Monday, May 15, 2006

CANNES PREVIEW 2006 (Part 1)

Cannes ’06 Preview (Part 1):
One more year without a pass... for the real news from on site I'd check the New York Times blog that A.O. and Mahnola are (hopefully) doing again this year... Nerve has Mike D'Angelo there writing a blog as well. in the meantime, here's an (extensive) primer on what we're all missing.

I'm just dealing with feature films in the Competition... to truly tackle short films and the other features I'd need to be there, or at least not be making TV all the time.

Wong Kar-Wai is presiding over a star-studded Feature Films Jury: Monica Belluci, Helena Bonham Carter, Lucrecia Martel, Zhang Ziyi, Samuel L. Jackson, Patrice LeConte, Tim Roth, Elia Suleiman.

The opening film is Ron Howard's The DaVinci Code. It screens tomorrow night but the press screening was tonight. Even though there have been almost no leaks (because there haven't been any test screenings), you already know everything you need to about this movie: Tom Hanks, Audrey Tautou, Ron Howard, Brian Grazer, Akiva Goldsman.

The films in competition:

Pedro Almodóvar: Volver

Volver stars Carmen Maura as a woman who, after her death, returns as a ghost to her hometown to resolve the loose ends she left in her life. Penelope Cruz and Lola Dueñas are her daughters, and Yohana Cobo plays her granddaughter.
Carmen Maura stars in her first Almodóvar film since Women on the Verge of a Nervous Breakdown (1988). Carmen was in the best of his early-period films: Pepi, Luci, Bom y otras chicas del montón (1980), ¿Qué he hecho yo para merecer esto!! (1984), Matador (1986), La Ley del deseo (1987), and Mujeres al borde de un ataque de nervios (1988). Its very exciting to see her back in the Almodóvar fold.

Sony Pictures Classics will release Volver in the US on June 23. The SPC press release calls Volver a "meeting of 'Mildred Pierce' (Michael Curtiz) and 'Arsenic and Old Lace' (Frank Capra), combined with the surrealistic naturalism of Almodóvar's fourth film, '¿Qué he hecho yo para merecer esto!!' (What Have I Done to Deserve This?)."
Inspired by his own mother, Volver indulges Almodóvar's obsession with female relationships, death, and motherhood, also exploring the gap between the places we come from and we places live (the people we were and the people we have become?).
Almodóvar won the best director prize in 1999 for All About My Mother.



The HD-shot British film Red Road is the first feature from Andrea Arnold. It's part of a project conceived by Lars von Trier where "three different promising writer-directors make three different features all using the same actors playing the same characters." (Variety). Andrea's 2003 short "Wasp" won the Oscar for best live-action short and the short film prize at Sundance in 2005.

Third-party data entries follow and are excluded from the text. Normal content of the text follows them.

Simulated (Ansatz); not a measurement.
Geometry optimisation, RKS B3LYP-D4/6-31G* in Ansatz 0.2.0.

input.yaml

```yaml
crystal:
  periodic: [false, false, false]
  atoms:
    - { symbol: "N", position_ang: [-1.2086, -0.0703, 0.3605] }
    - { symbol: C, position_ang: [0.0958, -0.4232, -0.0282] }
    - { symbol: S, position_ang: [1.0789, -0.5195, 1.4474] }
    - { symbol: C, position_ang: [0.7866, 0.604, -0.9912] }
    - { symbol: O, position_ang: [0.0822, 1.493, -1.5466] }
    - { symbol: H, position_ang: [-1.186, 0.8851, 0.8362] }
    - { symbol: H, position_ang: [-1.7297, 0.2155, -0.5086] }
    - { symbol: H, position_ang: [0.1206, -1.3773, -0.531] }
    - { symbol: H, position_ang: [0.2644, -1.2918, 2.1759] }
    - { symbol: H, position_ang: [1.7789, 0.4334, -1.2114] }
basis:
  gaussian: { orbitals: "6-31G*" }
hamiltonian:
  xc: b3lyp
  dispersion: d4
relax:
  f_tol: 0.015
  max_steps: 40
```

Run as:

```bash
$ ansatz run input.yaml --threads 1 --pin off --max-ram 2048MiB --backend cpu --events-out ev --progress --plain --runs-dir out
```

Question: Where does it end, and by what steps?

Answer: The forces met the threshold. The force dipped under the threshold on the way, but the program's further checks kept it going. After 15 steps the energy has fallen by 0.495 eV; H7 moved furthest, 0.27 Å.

Lucas Belvaux has a new film at Cannes, La Raison Du Plus Faible (The Weakest Is Always Right). While I don't know much about it (except that it's about a holdup, and either a drama and/or a comedy), a Belvaux film is an event for his ambition alone. In 2002, he released The Trilogy, a series of 3 films (On The Run / An Amazing Couple / After Life) that follow a a set of interlocking characters. Each film, though, uses different genre conventions: An Amazing Couple is comedy, On The Run is a noir thriller, After Life is a romantic drama.
Here is an interview with Belvaux about The Trilogy. He's also a significant actor, with over 40 films to his credit, including the lead in La Raison Du Plus Faible.



Indigènes follows 4 of the Algerian French soldiers who helped liberate France in WWII. It hans't been often recognizedr that thousands of the soldiers who liberated France in the 1940's were recruited from French colonies in Africa. In 1996 director Rachid Bouchareb was nominated for the Best Foreign Language Film Oscar for "Poussières de vie" ["Dust of Life"].



Israel Adrián Caetano brings Crónica de una fuga from Argentina. GoodAirs sums it up as "The story of four Argentine men, more or less free of political leanings, who are kidnapped and taken to a 'detention center' in the aptly-named suburb of Morón in the late 70s, the movie follows 120 days of interrogation and torture until the men escape one rainy night." having seen trailers / reas synopses / etc, I am superexcited to see this film. Peruse the website it's a good one. Caetano's A Red Bear was in the Director's Fortnight in '02, and got a ton of Silver Condor nominations (from the Argentina Film Critics Association). Crónica was an unexplaiend late add to the Competition, originally selected for Un Certain Regard.



Iklimler ("Climates") is a Turkish film by Nuri Bilge Ceylan. Ceylan won the Grand Prix at Cannes in 2003 for Uzak ("Distant").
Please watch the trailer for Iklimler, it's really good.



Sofia Coppola is presenting Marie Antoinette, starring Kirsten Dunst and Jason Schwartzman. I've already addressed this film somewhat in previous posts. Check the most recent international trailer here.



Pedro Costa's Juventude en Marcha is, i think, the only Portuguese film in Competition this year. It is about the passage of time in one's life - at least I think so. It's actual plot involves the impending demolition of a neighborhood, a woman leaving her husband, and an old man who thinks he is young.



Guillermo del Toro brings his horror-fairy tale "Pan's Labyrinth" to the Festivale... per Guillermo, Pan's Labyrinth "is the story of a young girl that travels with her mother and adoptive father to a rural area up North in Spain, 1944. After Franco´s victory. The girl lives in an imaginary world of her own creation and faces the real world with much chagrin. Post-war Fascist repression is at its height in rural Spain and the girl must come to terms with that through a fable of her own." Trailer at the website. del Toro is the filmmaker behind Cronos, and The Devil's Backbone, and Hellboy... as well as Mimic and Blade 2.



Flanders is Bruno Dumont's latest... it's a love story, and a war story. Dumon'ts L'Humanité won the Grand Jury Prize, Best Actor, and Best Actress awards at Cannes in 1999 [with 2 nonprofessional stars!].


10 down, 10 to go... another brief intro to the films should be expected soon... also expect me to pepper the blog with quotations of other people's reactions to the films and links and pics stolen from anyone in Cannes with an internet connection.

Plus, I bet you can't wait to hear my reaction to Mission Impossible III. Be ready for "An Open Letter to J.J. Abrams," coming soon.

1 comment:

Mike Russo said...

In case you were looking for like an excuse to blog (and I know I'm like the last person to talk), just thought I'd let you know I'm anxiously awaiting both part II of the preview and the MI3 vivisection. My breath be bated, yo.